East Timor: “Literacy Often Falls by the Way Side”

"East Timor waiting for school to start", Same (06/09/2010). Photo by john.hession on Flickr (CC BY 2.0)

“East Timor waiting for school to start”, Same (06/09/2010). Photo by john.hession on Flickr (CC BY 2.0)

Marking the International Literacy Day, September 8, The Asia Foundation's blog, In Asia presents striking numbers on the quality of educational outcomes in Timor-Leste, a country where “education, and literacy in particular, too often falls by the wayside”:

World Bank research found that 70 percent of first grade students in Timor-Leste were unable to read a single word of a simple text passage randomly selected in either of the country’s official languages, Portuguese or Tetun.
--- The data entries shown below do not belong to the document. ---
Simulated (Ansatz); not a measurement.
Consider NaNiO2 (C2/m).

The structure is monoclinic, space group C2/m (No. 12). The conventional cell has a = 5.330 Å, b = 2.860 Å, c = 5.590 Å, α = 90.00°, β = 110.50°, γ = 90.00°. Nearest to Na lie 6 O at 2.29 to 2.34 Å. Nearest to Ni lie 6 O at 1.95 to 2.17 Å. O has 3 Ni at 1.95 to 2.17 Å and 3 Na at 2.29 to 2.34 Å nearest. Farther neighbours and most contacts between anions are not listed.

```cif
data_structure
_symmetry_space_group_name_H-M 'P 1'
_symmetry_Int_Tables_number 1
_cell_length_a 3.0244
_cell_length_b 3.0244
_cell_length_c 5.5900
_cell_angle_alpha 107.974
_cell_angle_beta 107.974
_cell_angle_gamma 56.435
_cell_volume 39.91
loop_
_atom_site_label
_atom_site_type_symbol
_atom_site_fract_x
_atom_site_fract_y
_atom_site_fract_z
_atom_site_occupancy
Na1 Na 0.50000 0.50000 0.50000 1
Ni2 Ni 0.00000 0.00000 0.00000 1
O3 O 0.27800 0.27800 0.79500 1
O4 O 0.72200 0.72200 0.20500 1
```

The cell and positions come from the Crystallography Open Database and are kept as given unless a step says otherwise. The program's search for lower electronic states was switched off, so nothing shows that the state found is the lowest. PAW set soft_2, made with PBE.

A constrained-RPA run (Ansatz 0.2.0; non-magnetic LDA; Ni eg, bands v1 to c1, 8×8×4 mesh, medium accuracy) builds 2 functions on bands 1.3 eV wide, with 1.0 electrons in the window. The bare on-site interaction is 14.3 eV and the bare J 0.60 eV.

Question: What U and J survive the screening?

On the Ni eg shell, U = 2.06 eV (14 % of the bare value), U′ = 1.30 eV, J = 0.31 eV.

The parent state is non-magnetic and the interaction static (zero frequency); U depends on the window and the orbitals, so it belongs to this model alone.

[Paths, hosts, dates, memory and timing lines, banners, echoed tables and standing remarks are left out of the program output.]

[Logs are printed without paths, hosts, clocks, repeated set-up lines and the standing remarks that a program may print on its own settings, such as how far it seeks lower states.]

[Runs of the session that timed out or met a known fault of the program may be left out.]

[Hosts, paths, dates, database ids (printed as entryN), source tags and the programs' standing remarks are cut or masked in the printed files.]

The Silent Crisis in Timor-Leste’s Development Trajectory‘ by The Asia Foundation's Country Representative in Timor-Leste, Susan Marx, and Mário F. Costa Pinhero, stresses the ongoing debate on the language policy of Asia’s youngest nation. As Global Voices reported back in 2011, the number of national languages is up to 16 and dozens of other dialects are used on a daily basis by Timorese citizens. The article addresses progress and hindrance to government's strategies, and states that “a more fundamental challenge lies in the overwhelming lack of a reading culture“.